Here is my fantastic idea of how you, or anyone else you know that can develop a Facebook app. Or, if you are a company, I would be going out right now and hiring two gun Facebook application developers to start work TODAY. Facebook developers do charge a bit for spec work (the best way for them currently to monetise their skills), but if I was a company, a large corporation like Coke, or Nike etc I would be paying a team of developers to build the next killer Facebook app.

It would have to be something amazing, that users just could not do without. A revolution.
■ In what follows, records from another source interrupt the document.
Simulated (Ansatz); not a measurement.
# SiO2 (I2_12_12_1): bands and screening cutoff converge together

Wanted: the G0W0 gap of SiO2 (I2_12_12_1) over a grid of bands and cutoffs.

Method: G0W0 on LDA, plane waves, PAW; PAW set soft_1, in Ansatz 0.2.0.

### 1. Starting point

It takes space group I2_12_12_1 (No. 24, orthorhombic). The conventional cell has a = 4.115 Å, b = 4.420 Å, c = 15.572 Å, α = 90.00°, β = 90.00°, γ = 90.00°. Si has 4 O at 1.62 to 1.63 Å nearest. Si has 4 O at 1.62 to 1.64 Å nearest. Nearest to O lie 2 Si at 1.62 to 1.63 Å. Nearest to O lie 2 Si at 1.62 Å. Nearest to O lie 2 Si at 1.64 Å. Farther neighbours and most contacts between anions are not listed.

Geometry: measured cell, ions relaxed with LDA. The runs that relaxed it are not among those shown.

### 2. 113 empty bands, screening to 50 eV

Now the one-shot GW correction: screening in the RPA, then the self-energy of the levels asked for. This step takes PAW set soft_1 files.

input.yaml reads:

Facebook is fairly new territory, so I am sure that there is at least one fantastic idea that no one has thought about. What i would then do is embed my branding in the app every way that I could. Not enough to distract people from using it, but enough so that there would be no mistake who made it. If people familiarise themselves with your brand via repeated viewing, AND also associate it with the great time that they are having on Facebook then it is exposure that is worth major money. People are addicted to Facebook, the use it to plan their lives, keep in touch with friends and have fun. A captive audience if I ever saw one.

The beauty of the idea is that you don’t have to be a big player to get this reach and exposure. A small business, or even SEO consultant or pro blogger could gain a huge volume of traffic to their site and and the way that it could build your profile would be phenomenal. Why not team up with someone that has come up with a fantastic Facebook app, get joint naming or branding on it and then promote it as hard as you can online

If you already have a great Facebook app, go out and try to directly sell advertising for it to a major corporation. Show them the reach figures that your application gets. How many pages it is installed on, how many views those pages get per month. I am sure that they will be staggered at the numbers and pay you something. An up front fee, a licensing fee per month. It has to be better then earning the pocket change that Facebook developers are getting at the moment.

I think I have given away enough money making advice for today, just remember me when you are driving that Porche.